Groupon still wants to have its IPO, but the road to get there continues to be rough – well, more like a rollercoaster. Last week the company restated its revenues to a fraction of previous claims and chief operating officer Margo Georgiadis, who had left Google five months before to join the start-up, returned to the search giant.
The timing of the IPO is up in the air because the SEC has been going through the company’s filings like it didn’t have anything else to do. But questions about Groupon’s accounting standards and the information it has presented to the markets have been thorny from the start.
Groupon got a lot of attention just over a year ago when Google bid $6 bn for it. The board and investors turned down the offer because they thought they could do better with an IPO. At the time, the company was telling the press it had become profitable within eight months of going into business.
In June Groupon filed its S1 for a $750 mn IPO and revealed that it had lost $413 mn last year. In fact, the company had been swimming through red ink for several years. It also received a lot of criticism for creating financial metrics that seemed to overstate Groupon’s performance. Also in June chairman Eric Lefkofsky said the business would become ‘wildly profitable‘.
Groupon filed an amended S1 in July that de-emphasised some of the accounting madness. It also stepped back from Lefkofsky’s claim. Some investors were becoming suspicious of the information they saw and what the company didn’t report. There was also growing SEC scrutiny as the agency kept sending more questions to Groupon about the filing.

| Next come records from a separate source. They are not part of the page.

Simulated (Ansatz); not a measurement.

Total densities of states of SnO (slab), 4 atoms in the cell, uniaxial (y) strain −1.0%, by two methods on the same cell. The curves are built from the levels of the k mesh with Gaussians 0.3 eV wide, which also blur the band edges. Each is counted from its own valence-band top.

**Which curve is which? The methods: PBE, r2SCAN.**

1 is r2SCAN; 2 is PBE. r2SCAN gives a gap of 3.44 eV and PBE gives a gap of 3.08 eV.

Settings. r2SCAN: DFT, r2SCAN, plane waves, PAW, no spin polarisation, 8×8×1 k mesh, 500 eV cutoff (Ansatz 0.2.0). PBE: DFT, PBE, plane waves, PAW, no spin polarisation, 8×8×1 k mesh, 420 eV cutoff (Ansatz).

In August came another amended S1, this time with another quarter of financial data and more changes. But later that month came a different document: a memo from CEO Andrew Mason that attacked the criticism the company was getting and made more pronouncements about the future. Somehow, the memo leaked to the press. Fancy that.
And so there was talk of delaying the IPO because the SEC had questions about the memo. Finally, another amended S1 was filed to restate revenue because of SEC pressure. Maybe it would be easier all around for Groupon to move its headquarters to the SEC’s offices.